5. Practice silence.

The voice inside you only speaks when the world is quiet.





---


CONCLUSION: CAN YOU BE GOOD WITHOUT A RULEBOOK?


Yes.

In fact, it’s the only way to truly be good.


Because borrowed morality is about fear.

Unborrowed morality is about truth.


Borrowed morality performs goodness.

Unborrowed morality lives it.


When you stop acting good — and start being honest —

You will not need rulebooks.


Your conscience will become your compass.




---

---


HEALING DIALOGUE: UNBORROWED MORALITY — A VISITOR AT MADHUKAR’S HERMITAGE


(Set in Karnataka, at the forest hermitage of Madhukar, the scientist-turned-sage. A troubled young IAS officer visits him.)



---


Visitor:

Madhukar-ji… I’m not sure if I’ve come to the right place.

I have a strange problem.


Madhukar:

All problems are strange when the person is still pretending to be normal.

Speak.


Visitor:

I’ve spent my life doing everything “right.”

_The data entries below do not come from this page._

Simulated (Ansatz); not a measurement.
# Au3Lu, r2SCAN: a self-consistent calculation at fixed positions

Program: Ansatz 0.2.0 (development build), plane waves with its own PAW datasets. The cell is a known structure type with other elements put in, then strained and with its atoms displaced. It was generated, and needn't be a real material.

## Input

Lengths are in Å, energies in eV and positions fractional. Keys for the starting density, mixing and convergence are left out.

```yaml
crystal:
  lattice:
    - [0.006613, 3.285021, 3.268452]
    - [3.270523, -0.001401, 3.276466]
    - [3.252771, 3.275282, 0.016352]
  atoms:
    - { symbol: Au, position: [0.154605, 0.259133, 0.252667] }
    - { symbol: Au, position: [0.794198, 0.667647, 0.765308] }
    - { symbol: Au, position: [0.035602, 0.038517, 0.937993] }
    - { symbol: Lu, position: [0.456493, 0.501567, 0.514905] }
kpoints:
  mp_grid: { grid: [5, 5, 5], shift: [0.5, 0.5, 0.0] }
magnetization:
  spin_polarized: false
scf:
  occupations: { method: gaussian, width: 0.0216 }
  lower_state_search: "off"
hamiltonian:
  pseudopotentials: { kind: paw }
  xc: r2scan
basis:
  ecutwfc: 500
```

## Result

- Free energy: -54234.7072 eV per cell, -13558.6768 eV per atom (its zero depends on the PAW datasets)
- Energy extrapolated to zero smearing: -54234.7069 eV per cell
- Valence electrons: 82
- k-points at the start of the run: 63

Cleared UPSC, follow the Constitution, pay my taxes, follow rituals, respect my elders.

But I feel… hollow.

Like none of it is mine.

Like I’m just wearing a uniform made of other people’s morals.


Madhukar:

And now the fabric itches?


Visitor:

Yes.

I recently punished a poor man for cutting trees in a restricted forest.

I followed the law.

But… the guilt has not left me.

He said, “Sir, my children are hungry.”

I had no answer.

I still don’t.


Madhukar (quietly):

So you followed the law… and violated your heart.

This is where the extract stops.